Fluent.ai is Quickly Becoming the New Standard for Voice Recognition

Voice recognition is an established tech component in everything from virtual assistants to cars, but sometimes it can be a bit spotty—just ask anyone with a thick accent.

Fluent.ai is improving the voice recognition game—one garbled sentence at a time—as more multinational companies turn to the Montreal-based organization for its state-of-the-art platform. Fluent.ai created the world’s first acoustic voice interface for intelligent devices and user interfaces. It can be used with consumer-electronic OEMs and telecom service providers around the globe.

The product is called the Fluent AI Engine and uses a neural network and machine learning to learn languages on-the-fly, just like a child might. It associates specific sets of sounds with an intended command, which means Fluent AI is the first entirely acoustic voice interface. This gets rid of the complex and often inaccurate step of converting speech to text, which is what Amazon’s Alexa or Apple’s Siri does.

Fluent AI ran a few tests against other AI voice assistants to see how it measured up. In the first test, Fluent.ai used a small and specific vocabulary, working offline, against a bigger speech-recognition technology connected to the cloud. The second test had both systems working offline with the same vocabulary.

Normal speech-recognition platforms claim around a 95 per cent accuracy rate, but only in ideal environments, such as low background noise and a clear unaccented American English speaker. In the two tests that were run, Fluent AI used speakers with accents in a fairly noisy environment and maintained accuracy rates of 96 per cent. The other competitor? Only 72 per cent.

Acoustic voice interfaces work wonders when it comes to updating them with new languages. In a case where Fluent AI was tasked to create a multilingual automated-voice-response system, the platform took 10 weeks to create functioning custom models for multiple languages as a proof of concept. This would normally take other systems, several months, or even years.

“Fluent.ai demonstrated how customer-service operations can quickly roll out AVR support for additional languages at a fraction of the cost, and in a fraction of the time, compared with conventional voice-assist platforms, for a much shorter time to market,” said Niraj Bhargava, CEO of Fluent.ai. “For our telecom customers, this extends beyond call centre operations to include smart devices for the connected home and the Internet of Things.”

Perhaps the most impressive aspect of the Fluent AI Engine is that it can understand everyone. Thick Scottish brogue? No problem. Eloquent Southern twang? Fluent.ai has your back.
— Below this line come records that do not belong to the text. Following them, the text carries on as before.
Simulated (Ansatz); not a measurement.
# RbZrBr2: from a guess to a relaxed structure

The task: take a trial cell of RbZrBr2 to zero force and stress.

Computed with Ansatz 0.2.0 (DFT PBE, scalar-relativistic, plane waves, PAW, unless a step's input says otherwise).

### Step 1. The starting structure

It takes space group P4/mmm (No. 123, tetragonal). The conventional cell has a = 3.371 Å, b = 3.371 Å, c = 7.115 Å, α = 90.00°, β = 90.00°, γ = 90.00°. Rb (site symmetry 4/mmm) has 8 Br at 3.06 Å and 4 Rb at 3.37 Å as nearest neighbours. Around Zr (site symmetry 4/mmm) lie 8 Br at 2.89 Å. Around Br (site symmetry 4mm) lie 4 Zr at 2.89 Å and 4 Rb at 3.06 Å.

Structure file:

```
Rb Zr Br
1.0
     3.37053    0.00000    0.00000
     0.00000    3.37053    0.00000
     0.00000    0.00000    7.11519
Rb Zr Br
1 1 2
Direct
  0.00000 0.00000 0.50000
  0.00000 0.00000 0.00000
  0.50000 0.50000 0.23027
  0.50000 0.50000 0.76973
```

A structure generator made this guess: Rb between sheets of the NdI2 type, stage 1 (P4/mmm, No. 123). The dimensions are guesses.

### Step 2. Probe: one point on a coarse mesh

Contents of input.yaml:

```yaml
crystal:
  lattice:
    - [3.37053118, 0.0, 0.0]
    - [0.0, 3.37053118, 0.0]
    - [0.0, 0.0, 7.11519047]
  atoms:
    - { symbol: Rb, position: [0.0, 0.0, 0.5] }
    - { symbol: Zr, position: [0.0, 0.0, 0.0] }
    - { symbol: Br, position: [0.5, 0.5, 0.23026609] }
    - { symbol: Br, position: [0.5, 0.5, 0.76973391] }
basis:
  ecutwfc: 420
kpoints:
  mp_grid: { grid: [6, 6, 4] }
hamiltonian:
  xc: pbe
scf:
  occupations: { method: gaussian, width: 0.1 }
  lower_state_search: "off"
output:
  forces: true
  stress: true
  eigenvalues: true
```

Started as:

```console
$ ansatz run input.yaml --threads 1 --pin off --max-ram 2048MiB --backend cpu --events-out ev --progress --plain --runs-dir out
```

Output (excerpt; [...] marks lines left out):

“Consumer needs often lie with a platform that can quickly be taught to understand specific language for a specific context,” reads a statement from the company. “And most importantly, do so with at least 96 per cent accuracy – every single time and regardless of language, accent, speech impairment or background noise. That’s Fluent.ai.”

Earlier this year Fluent.ai received $1.8 million in seed financing to accelerate commercialization of their platform. The company is working with several large organizations and the exact names and nature of their partnerships will be unveiled soon.